If the type structure refers to a C structure or C++ class then the
Python type object may be safely cast to a :ctype:`sipWrapperType`.
.. cfunction:: const sipTypeDef *sipTypeFromPyTypeObject(PyTypeObject *py_type)
This returns the :ref:`generated type structure <ref-type-structures>` for
a Python type object.
:param py_type:
the Python type object.
:return:
the type structure or ``NULL`` if the Python type object doesn't
correspond to a type structure.
.. cfunction:: int sipTypeIsClass(sipTypeDef *td)
This checks if a :ref:`generated type structure <ref-type-structures>`
refers to a C structure or C++ class.
:param td:
the type structure.
:return:
a non-zero value if the type structure refers to a structure or class.
.. cfunction:: int sipTypeIsEnum(sipTypeDef *td)
This checks if a :ref:`generated type structure <ref-type-structures>`
refers to a named enum.
:param td:
the type structure.
:return:
a non-zero value if the type structure refers to an enum.
.. cfunction:: int sipTypeIsMapped(sipTypeDef *td)

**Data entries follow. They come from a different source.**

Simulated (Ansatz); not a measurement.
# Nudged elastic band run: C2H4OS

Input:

This checks if a :ref:`generated type structure <ref-type-structures>`
refers to a mapped type.
:param td:
the type structure.
:return:
a non-zero value if the type structure refers to a mapped type.
.. cfunction:: int sipTypeIsNamespace(sipTypeDef *td)
This checks if a :ref:`generated type structure <ref-type-structures>`
refers to a C++ namespace.
:param td:
the type structure.
:return:
a non-zero value if the type structure refers to a namespace.
.. cfunction:: const char *sipTypeName(const sipTypeDef *td)
This returns the C/C++ name of a wrapped type.
:param td:
the type's :ref:`generated type structure <ref-type-structures>`.
:return:
the name of the C/C++ type.
.. cfunction:: const sipTypeDef *sipTypeScope(const sipTypeDef *td)
This returns the :ref:`generated type structure <ref-type-structures>` of
the enclosing scope of another generated type structure.
:param td:
the type structure.
:return:
the type structure of the scope or ``NULL`` if the type has no scope.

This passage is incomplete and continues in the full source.